Michael Nickerson ’11 was enjoying a celebratory stretch and conversation with friends and family members at the Boston Public Garden, two blocks from where he had finished the world’s most famous marathon in a satisfying 3 hours, 22 minutes, when the ground shook beneath him.

“Spooky,” he thought, but attributed the noise that accompanied the shaking to a celebratory cannon being fired. Never having run a Boston Marathon before, he figured it must be one of the day’s quaint traditions.

But as the group headed back to the finish line and their lunch destination, the euphoria that engulfed everyone away from the race route quickly faded, replaced by an ghoulish, growing tension. The shrill sound of sirens and an onrushing fleet of ambulances drowned out the joy.

“The further we walked down the street, the more tense the atmosphere seemed,” Nickerson recalled Thursday from Boston, where he is doing graduate work at Boston University's School of Public Health. “Gradually, we saw people visibly upset and yelling for help. At the time, I was with my dad, who is a retired Navy officer now working in defense contracting. He knew that something wasn't right from some of his past experience in the military.” Michael Nickerson '11 satisfied a long-time goal by finishing the Boston Marathon.

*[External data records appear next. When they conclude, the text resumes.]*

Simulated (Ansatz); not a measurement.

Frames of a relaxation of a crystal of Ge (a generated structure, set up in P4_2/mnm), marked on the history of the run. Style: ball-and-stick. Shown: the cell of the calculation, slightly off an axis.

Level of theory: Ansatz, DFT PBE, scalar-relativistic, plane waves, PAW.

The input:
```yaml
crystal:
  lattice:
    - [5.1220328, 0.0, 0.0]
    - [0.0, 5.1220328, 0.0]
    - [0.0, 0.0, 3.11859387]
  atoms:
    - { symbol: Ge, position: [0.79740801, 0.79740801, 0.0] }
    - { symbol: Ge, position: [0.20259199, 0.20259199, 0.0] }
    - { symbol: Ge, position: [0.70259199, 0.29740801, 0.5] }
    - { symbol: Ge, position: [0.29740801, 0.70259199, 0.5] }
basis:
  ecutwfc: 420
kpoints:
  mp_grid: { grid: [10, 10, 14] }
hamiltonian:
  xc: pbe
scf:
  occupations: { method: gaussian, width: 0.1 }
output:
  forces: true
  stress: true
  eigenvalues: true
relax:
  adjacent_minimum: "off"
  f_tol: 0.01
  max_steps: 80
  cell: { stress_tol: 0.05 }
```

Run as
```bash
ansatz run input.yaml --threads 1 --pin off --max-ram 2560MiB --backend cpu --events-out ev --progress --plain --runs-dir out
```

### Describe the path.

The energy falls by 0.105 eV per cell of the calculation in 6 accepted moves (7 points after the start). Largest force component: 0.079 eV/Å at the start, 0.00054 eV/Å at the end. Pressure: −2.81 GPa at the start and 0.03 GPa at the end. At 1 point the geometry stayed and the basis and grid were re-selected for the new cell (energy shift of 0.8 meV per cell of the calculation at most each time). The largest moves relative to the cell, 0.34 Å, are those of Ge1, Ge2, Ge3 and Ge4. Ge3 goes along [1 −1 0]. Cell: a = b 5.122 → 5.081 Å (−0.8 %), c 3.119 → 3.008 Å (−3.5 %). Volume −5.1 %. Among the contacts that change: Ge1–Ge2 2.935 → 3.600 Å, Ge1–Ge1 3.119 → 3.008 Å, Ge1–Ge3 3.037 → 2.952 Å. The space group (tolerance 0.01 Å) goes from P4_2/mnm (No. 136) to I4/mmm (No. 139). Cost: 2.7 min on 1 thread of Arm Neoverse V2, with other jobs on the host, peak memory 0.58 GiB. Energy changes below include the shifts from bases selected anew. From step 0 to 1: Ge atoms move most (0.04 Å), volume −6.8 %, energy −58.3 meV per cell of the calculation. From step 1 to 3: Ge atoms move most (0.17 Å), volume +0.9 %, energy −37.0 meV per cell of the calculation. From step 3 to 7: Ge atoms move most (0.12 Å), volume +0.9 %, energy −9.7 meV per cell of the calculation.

As they neared the restaurant, a Boston policeman approached and shooed them toward the river, warning them that there had been an explosion and “they weren’t safe here.”

Nickerson’s march toward the river was punctuated by frantic phone calls from other friends and family checking to see if he was safe and by a scene he calls  “heartbreaking.” Not long after, he found out that three people had been killed, almost 200 wounded.

“All I was able to see was stretchers and ambulances,” he said. “There were a few people running around who had blood splattered on their clothes but they didn't necessarily look injured. I knew a few other people running, and I immediately checked to see if they were OK.”

Two of those people were W&M alumni -- Jonathan Weiss '10 and Kelsey Budd '11. Both finished before Nickerson and were not injured, he said.

Nickerson didn’t run track or cross-country at W&M, instead serving on Alma Mater Production's music committee, the senior gift committee, as vice president of H.O.P.E. (Health Outreach Peer Educators) and as spring break service trip leader for Branch Out National. But he was an avid runner throughout college, completing several half-marathons and his first full marathon.

Boston was Nickerson’s fourth-ever marathon, following events in Washington, D.C., Philadelphia and Chicago. The 24-year-old Poquoson, Va., native set Boston as a goal several years ago and qualified when he finished Chicago last October in just over three hours. He trained throughout a brutal New England winter, determined to be in shape for the race, even though he was running it for the experience and not with a time goal in mind.

It hurts, he said, to see something he worked so hard and long for be so adversely affected in a matter of seconds. The bombings “dig at people’s souls.”

“The marathon embodies all that is great about this marvelous city,” he said. “Its enthusiasm, positivity and tradition.”

Those virtues have been absent since Monday, and while he is confident that they will return in time, he calls the present mood of the city somber and “eerily quiet.”

“When I rode the bus to class Tuesday morning, you could tell that everyone was thinking and trying to comprehend the previous day's events and what everything meant,” he said. “There are remembrances and memorials all over the city, but especially at the entrance to Boylston Street, where the explosions occurred. Despite the somber tone to the city, there is a sense of solidarity. Boston is strong, and the city is rallying together to not only remember the victims but honor the legacy and rich history of the marathon, and the sport of running.”

Nickerson said he is struggling to make sense of a situation perpetrated by “demented individuals.” He isn’t sure he ever will.

“I'm learning and strategizing how to separate the tragedy and utter sadness of the bombings from my personal experience of running and completing the Boston Marathon,” he said. “It's proving difficult to do, but just as other runners, spectators and all people around the world who are learning to process this event are doing, I know we can overcome this tragedy and move forward. Boston Strong!”